An additional requirement for the MSc Public Health (all streams) is some evidence of ability in maths, post-16 year education. Preference will also be given to applicants with relevant work experience.
Applications with an appropriate technical qualification, or equivalent qualification and experience from overseas, are also welcomed.
Any student who does not meet the minimum entry requirement above but who has relevant professional experience may still be eligible for admission. Qualifications and experience will be assessed from the application.
Applications for London-based Study
Applications should be made to MSc Public Health in the first instance.
Applications should be made online. Paper application forms are available upon request and will normally incur an administration fee of £50. You must send a copy of the personal details and photograph page of your passport with all paper applications. Your application will not be considered until you have provided the above documents.
Applicants wishing to be considered for School scholarships should apply as early as possible. Deadlines for scholarship applications appear on the Masters Funding webpage. Course applications will be considered until all places on the course have been filled. Notification of when a course is closed will appear on the relevant course webpage.All applicants should be able to start the course on the first day of the academic year.
All Masters courses are offered on a part-time basis over two years. Students interested in part-time study should contact the appropriate Course Organiser, via the Registry, to discuss course requirements and likely timetables, and should read the Masters degree information.
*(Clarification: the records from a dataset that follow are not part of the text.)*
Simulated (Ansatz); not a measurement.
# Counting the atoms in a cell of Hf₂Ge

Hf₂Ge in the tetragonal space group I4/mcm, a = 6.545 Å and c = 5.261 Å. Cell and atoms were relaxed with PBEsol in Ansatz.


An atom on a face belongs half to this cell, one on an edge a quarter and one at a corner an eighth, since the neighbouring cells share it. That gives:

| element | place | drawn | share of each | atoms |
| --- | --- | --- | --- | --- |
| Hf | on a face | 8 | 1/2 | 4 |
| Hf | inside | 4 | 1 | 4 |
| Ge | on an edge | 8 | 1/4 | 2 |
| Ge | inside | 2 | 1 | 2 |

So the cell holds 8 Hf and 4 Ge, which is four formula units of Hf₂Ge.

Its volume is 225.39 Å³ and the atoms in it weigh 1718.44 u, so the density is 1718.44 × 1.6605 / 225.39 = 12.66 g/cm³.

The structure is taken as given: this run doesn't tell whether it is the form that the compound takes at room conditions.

There are two ways of undertaking part-time study:
1) attending part-time throughout the two years: Students need to be available for up to four or five half days every week for 27 weeks per year. Evidence may be required to prove that applicants are able to commit this minimum period of time to their study
2) attending full-time for modules in the first two terms in Year 1 (September-March), and undertaking third term modules, exams and project in Year 2 (April - September). Such an option may be attractive to applicants who are unable to be released from employment for a continuous twelve-month period. This option is called split study.
All courses last one year for full-time study or two years for part-time study.